Some of us have gotten angry or frustrated – perhaps because we feel stuck inside or helpless to do anything. Some of us have shed a tear – sadness of the people we’re not seeing or cancelled events. Some of us have felt the tug of a low mood or depressive thoughts which attempt to take us into a darkness. Some of us are shattered from looking after children who would normally burning energy at school. Some of us feel alone as we’ve not seen friends or neighbours for days. We but on a brave face and we keep going.
Palm Sunday is not the same this year. The hosannas are not being lifted by congregations around the world. Yet, together I encourage you and me to rejoice in the Lord. Philippians 4:4-7 says
“Rejoice in the Lord always. I will say it again: Rejoice! Let your gentleness be evident to all. The Lord is near. Do not be anxious about anything, but in every situation, by prayer and petition, with thanksgiving, present your requests to God. And the peace of God, which transcends all understanding, will guard your hearts and your minds in Christ Jesus.”
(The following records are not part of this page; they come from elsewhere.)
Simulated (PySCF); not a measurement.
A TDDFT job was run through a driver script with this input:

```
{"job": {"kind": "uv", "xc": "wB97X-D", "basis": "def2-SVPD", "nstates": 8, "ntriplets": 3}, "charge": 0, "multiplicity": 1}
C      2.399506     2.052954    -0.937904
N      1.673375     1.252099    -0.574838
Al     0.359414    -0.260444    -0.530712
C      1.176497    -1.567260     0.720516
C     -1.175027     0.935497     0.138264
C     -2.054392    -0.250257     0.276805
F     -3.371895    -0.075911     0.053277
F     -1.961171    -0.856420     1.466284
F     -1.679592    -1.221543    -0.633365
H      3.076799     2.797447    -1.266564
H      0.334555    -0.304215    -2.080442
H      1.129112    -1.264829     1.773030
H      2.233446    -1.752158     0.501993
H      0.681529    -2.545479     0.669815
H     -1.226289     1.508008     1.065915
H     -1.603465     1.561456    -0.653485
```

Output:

The word rejoice usually instils in me imagery of celebrations and dancing, but I want to suggest that we can rejoice quietly, not in outward exuberance but in the raising of our spirits and lifting the burdens that weigh heavily on our hearts.
Christian’s have used meditation for centuries; it is a well-known spiritual discipline. Mindfulness is meditative process used by many, including the NHS which explains:
“An important part of mindfulness is reconnecting with our bodies and the sensations they experience. This means waking up to the sights, sounds, smells and tastes of the present moment. That might be something as simple as the feel of a banister as we walk upstairs.”
When it comes to faith, we are required to live with uncertainties, that is what faith is. “Now faith is the assurance of things hoped for, the conviction of things not seen” (Hebrews 1:1). If we take our focus off that which gives us hope and security, if we become distracted by events around us, it will lead to anxiety.
When Paul writes to say “Rejoice in the Lord always: I will say it again, rejoice!” he is not suggesting we lose sight or touch with the world and with blind abandonment sing and dance to forget our troubles. No. Paul reminds us to reconnect with Jesus. “Do not be anxious about anything, but in every situation, by prayer and petition, with thanksgiving, present your requests to God.” As Christian’s we are able to rejoice, not because we can’t see the world, the problems, the restricts, suffering, and death. Rather our hearts and minds are calmed when we take the time to wake up to the sights, sounds, smells and tastes around us, and find the things for which we can say thank you.
We can turn the “stuck at home” into “safe at home” and the “longing to see friends” into “grateful to have friends who we miss and who miss us”.
So, let us be mindful and rejoice in the Lord.
- Become aware of yourself – observe the things around you, become aware of what you are touching and how that feels, take a few deep breaths and notice the smells.
- Name your thoughts and feelings.
- Look at a cross (perhaps hold one if you have one or even make one)
- Name three things you are thankful for (say them out loud or write them down if that helps) and offer them to God.